Creating a new webmaker.org page for mentors


TLDR version of this post:

More context, rationale and design brief below.

Creating webmaker.org/mentors

I’ve been working with the Webmaker Mentor team to create a new page for mentors on webmaker.org. The goal: turn our offerings for mentors into something…

  • a) easy to find and understand,
  • b) highlighting the key calls to action, in a way that
  • c) feels like a cohesive whole, instead of disconnected bits and pieces.

This posts summarizes our work and thinking to date. Building from the context provided by:

“Mentor funnel” and “mentor flow”

This quarter we’re going to focus on two key pieces:

  • a) the mentor funnel. How do mentors find us? What paths and on-ramps do they take?
  • b) mentor flow. What happens once they get there? What are the steps in the process for teaching or mentoring your first time? What’s the psychology and user experience like? How do we make it all easier?

Mentor flow: What are our main calls to action?

Let’s start with the mentor flow piece. What are some core actions and ways for mentors to get involved?

  1. Join. Join our global mentor community. With easy ways to get started, stay in touch, and contribute back.
  2. Teach. Access and share free tools, kits and learning resources. Get started in five minutes or less. Make, teach and learn as you go.
  3. Connect. Connect with other mentors near you, and around the world. Share ideas, compare notes and see what others are doing.
  4. Network. Lots of smart organizations are already doing this work in your community. Bring together code clubs, hacker spaces, libraries, etc. in your hometown, with help from the Hive network.
  5. Get help. Easy ways to access support, find answers to questions when you’re stuck, and go further.
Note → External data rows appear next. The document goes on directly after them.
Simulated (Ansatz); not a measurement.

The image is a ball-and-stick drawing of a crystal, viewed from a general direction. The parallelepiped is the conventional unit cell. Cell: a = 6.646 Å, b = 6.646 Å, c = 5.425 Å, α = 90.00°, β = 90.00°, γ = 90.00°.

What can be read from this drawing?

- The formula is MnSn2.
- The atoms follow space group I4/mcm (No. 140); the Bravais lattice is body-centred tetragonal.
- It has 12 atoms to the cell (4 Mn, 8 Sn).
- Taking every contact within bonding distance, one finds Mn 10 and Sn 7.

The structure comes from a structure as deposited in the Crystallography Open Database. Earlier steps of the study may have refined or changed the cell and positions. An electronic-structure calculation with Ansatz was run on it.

Which of those are the most important?
Answer: JOIN. Our latest thinking is that most important of these calls to action is “join,” and that the page should reflect that as the #1 design goal. If users do ONE thing once they hit the page, that’s probably the most important. Why?

  1. It makes all the other steps easier. Once you’ve joined (by creating a quick and easy account on Webmaker.org, and self-identifying as a mentor), it’ll become easier to:
    • connect with other mentors near you,
    • save the projects you create using Webmaker tools, and
    • share your profile, stories and resources.
  2. It’s our lifeline for staying in touch. Turning casual mentors into repeat mentors, and hopefully moving up a ladder of engagement over time.
  3. It’s key for us to track our growth and measure how we’re doing. We want to 10x our mentor community this year. But right now, we have no clear way to measure that.

Design challenge: make sure the value of “join” is clear and compelling for mentors. No one likes meaningless sign-ups or “creating accounts.” So “join” needs to feel good and provide real value. (The killer feature, in my view, is the ability to save your work. Using Popcorn Maker and Thimble is way more awesome with an account, and Persona makes it genuinely painless.)

Ok then. So what might the page design look like, then?

Maybe a wireframe like this:

  • Tier 1: Crisply explain what it our mentor offering is in an inspirational way. Driving into the main call to action.
  • Tier 2: The secondary calls to action. With additional on-ramps and pathways.

Using Popcorn to help tell the story

Explaining what’s on offer in a crisp way is a primary goal. This stuff isn’t necessarily obvious or crystal clear for people encountering it for the first time, and both “webmaking” and “mentors” are unfamiliar terms for many. So let’s…

  • Capture it in a single headline. It should be inspirational and telegraph our non-profit, “let’s change the world together” ethos.
  • Use a simple 30-second Popcorn video to explain. Doesn’t have to be fancy — just audio with pages and links over top. That way we can pull in the actual tools and resources, in addition to just talking about them.
  • Summarize the story in three sentences. Focused on what, who and why.

A global community of friendly humans on a mission

One of the key pieces of feedback from our mentor feedback is that we need to signal our ethos. That this isn’t just about software or teaching people to code — we have a shared mission, and we want to work together as part of a big tent for teaching the world the web.
The other key piece of information that needs to come across is the fact that this community is real — it’s not just an idea; we have real people doing real, inspiring stuff around the world. We need to signal that with our imagery and message.
I’m not a designer. But here’s a quick and dirty mock-up that tries to pull that into practice:

  1. “Let’s teach the world the web.” If mentors gathered under a banner in a crowd, what would that banner say? What words would they paint on a t-shirt? Why do they care about this?
  2. Supporting calls to action help spell out the value proposition. The three supporting calls to action try to unpack or explain the value of “join us” — while also linking straight through to those pages.
  3. Human, global, real. The video poster image says we’re a) a community of friendly humans that’s b) genuinely global and c) real.
  4. Bringing together groups and orgs in your hometown. From our user’s point of view, it’s about something you do with other organizations, not just by yourself. In a way that speaks to hometown civic pride.
  5. Supporting links and content go below. Primarily: the #mozhelp Scribble Live feed, to get dynamic, mentor-generated content on the page. Plus supporting links for pages to support, FAQ, etc.

The copy and design are rough

But what do you think about the general strategy, calls to action and copy? And how do we ensure the value of joining is clear and compelling?

1 response

  1. Pingback from Building the Hive NYC Learning Network Archives | on :

    […] and sharing of your content, the archives and its larger contexts of Connected Learning and the Mozilla Mentor Community, also strives to facilitate your learning and making around innovative education practices. So […]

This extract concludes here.